Greek art mostly includes much pottery, sculpture, architecture and painting. The ancient Greeks made pottery for everyday use; for example cups, jugs and bowls were often used. The few exceptions were trophies that were won at games such as the Panathenaic amphorae. The Panathenic amphorae was a large ceramic vessel that contained the olive oil that was from the sacred grove of Athena. Another exception was that pottery was also used for funeral urns. The history of Greek pottery is divided into different periods; Proto-Geometric (1050 BC) , Geometric (900 BC), Archaic (750 BC), and the Red Figure (530 BC). The range of colors which could be used on pots was restricted by the technology of firing: black, white, red, and yellow were the most common. In the three earlier periods, the pots were left their natural light color, and were decorated with slip that turned black in the kiln. “During the Proto-Geometric and Geometric periods, Greek pottery was decorated with abstract designs. In later periods, as the aesthetic shifted and the technical proficiency of potters improved, decorations took the form of human figures, usually representing the gods or the heroes of Greek history and mythology. Battle and hunting scenes were also popular, since they allowed the depiction of the horse, which the Greeks held in high esteem. In later periods erotic themes, both heterosexual and male homosexual, became common” (Wikipedia 1).

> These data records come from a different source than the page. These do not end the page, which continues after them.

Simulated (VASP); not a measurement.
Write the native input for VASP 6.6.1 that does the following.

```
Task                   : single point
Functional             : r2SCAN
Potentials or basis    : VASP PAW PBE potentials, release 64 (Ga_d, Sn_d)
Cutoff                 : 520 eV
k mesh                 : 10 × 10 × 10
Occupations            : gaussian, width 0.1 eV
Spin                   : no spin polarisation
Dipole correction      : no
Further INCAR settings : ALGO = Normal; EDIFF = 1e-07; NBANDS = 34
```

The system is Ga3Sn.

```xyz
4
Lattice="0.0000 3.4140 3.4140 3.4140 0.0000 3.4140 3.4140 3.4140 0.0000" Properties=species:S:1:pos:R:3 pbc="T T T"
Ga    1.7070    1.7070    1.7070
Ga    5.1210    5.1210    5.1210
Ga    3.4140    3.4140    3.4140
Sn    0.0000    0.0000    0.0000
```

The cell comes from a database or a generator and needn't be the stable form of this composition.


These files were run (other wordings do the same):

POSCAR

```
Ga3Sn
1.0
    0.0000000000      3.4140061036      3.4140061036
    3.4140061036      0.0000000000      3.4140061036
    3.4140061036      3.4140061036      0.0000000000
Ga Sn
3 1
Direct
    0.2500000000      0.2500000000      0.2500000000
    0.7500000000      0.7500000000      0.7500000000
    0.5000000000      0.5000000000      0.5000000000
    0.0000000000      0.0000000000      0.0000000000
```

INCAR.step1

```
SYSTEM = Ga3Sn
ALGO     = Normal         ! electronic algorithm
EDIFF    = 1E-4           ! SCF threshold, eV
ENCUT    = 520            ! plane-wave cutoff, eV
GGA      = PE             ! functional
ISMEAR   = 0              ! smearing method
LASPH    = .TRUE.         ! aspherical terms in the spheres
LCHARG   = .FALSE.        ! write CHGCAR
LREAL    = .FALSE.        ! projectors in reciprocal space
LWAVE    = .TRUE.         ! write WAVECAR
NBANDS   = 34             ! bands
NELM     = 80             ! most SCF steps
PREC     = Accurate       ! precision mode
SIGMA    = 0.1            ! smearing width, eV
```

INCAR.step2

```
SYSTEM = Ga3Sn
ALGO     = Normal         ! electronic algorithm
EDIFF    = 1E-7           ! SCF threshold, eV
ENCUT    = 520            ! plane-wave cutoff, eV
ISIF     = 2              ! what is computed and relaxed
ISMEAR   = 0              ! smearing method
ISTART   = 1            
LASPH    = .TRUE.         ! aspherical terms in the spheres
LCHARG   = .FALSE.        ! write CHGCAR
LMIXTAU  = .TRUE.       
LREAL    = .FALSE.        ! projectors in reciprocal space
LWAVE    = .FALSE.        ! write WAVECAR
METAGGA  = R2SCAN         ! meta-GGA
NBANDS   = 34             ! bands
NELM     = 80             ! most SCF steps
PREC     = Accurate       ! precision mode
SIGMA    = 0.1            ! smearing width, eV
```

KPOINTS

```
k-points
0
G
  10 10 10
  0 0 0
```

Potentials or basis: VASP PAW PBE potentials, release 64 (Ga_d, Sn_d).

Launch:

Those who practiced the visual arts, including sculpture, were held in low regard in ancient Greece, viewed as mere manual laborers. Plutarch (Life of Pericles, II) said “we admire the work of art but despise the maker of it”; this was a common view in the ancient world. A lot of sculptures during the Greek era were based on many different deities and heroes. Many sculptures of Greek gods were in the great temples like Parthenon in Athens, and the Temple of Zeus in Olympia. During this period sculpture became more and more naturalistic. Common people, women, children, animals and domestic scenes became acceptable subjects for sculpture, which was commissioned by wealthy families for the adornment of their homes and gardens. Realistic portraits of men and women of all ages were produced, and sculptors no longer felt obliged to depict people as ideals of beauty or physical perfection.
Sculpture is by far the most important surviving form of Ancient Greek art, although only a small amount of sculptures have survived. Greek sculpture was very significant during the Italian Renaissance, and remained the “classic” model for European sculpture until the arrival of modernization in the late 19th century.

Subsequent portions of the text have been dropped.